AI Impact Summit: Will Artificial Intelligence Eclipse Nature’s Wisdom?
AI is neither inevitable trauma nor guaranteed transformation. It is an amplifier. The Delhi summit must therefore convey Bharat’s civilisational wisdom — the natural intelligence systems that sustained life long before algorithms. The future of nature will depend not on how intelligent our machines become, but on whether humanity remains wise enough to align them with the only system that has sustained life for billions of years. Artificial Intelligence may dominate global conversation. But Natural Intelligence remains the foundation of survival.
Artificial Intelligence has captured global attention with unprecedented intensity. Governments worldwide are investing billions. Corporations are restructuring strategies. Communities are preparing for adaptation. Universities are redesigning education.
India’s Global AI Impact Summit (16–20 February 2026) reflects this historic turning point. Humanity stands at the threshold of a technological transformation that will reshape economies, societies and governance systems.
Yet amid this excitement, a deeper and more fundamental question remains largely absent from public discourse: as humanity accelerates toward Artificial Intelligence, is it drifting away from nature’s intelligence that has sustained life on Earth for 4.5 billion years and survived five mass extinctions?

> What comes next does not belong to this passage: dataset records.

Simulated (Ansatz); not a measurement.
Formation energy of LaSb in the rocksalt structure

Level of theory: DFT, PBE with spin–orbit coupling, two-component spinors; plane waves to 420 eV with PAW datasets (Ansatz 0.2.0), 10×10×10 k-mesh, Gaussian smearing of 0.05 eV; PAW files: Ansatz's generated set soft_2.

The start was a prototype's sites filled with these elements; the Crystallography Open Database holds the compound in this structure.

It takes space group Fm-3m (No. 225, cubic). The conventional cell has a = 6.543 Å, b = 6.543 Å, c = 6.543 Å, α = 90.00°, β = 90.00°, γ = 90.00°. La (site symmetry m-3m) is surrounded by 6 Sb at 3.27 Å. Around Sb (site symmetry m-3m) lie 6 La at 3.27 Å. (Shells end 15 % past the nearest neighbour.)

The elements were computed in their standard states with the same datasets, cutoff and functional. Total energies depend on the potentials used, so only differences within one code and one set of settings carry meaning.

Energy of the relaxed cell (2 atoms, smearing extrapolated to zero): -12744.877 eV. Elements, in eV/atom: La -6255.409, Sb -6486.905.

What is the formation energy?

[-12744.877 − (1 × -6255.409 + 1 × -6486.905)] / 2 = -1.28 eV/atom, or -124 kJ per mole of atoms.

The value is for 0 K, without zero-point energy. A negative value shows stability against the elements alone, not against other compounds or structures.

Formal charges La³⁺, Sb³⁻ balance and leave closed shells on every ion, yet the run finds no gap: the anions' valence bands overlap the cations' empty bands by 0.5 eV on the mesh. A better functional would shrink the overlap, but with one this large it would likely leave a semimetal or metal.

Nature’s Wisdom vs Artificial Intelligence
This question assumes critical significance as India hosts the 2026 global summit — the largest of the four such summits held so far. The Indian Knowledge System places wisdom above mere intelligence. It encompasses observations ranging from microbes to mammoths, teachings from mountains to meadows, and insights from rivers, forests and oceans. Human civilisation shaped science, philosophy, agriculture, yoga and the arts through sustained observation of nature over millennia.
In the race to lead the development of Artificial Intelligence in the 21st century, India must not forget the deeply rooted intelligence of nature that shaped its civilisational wisdom. The summit offers India a unique opportunity to present this foundational perspective, drawing from traditions such as the Vedas, while contributing meaningfully to global debates on AI governance.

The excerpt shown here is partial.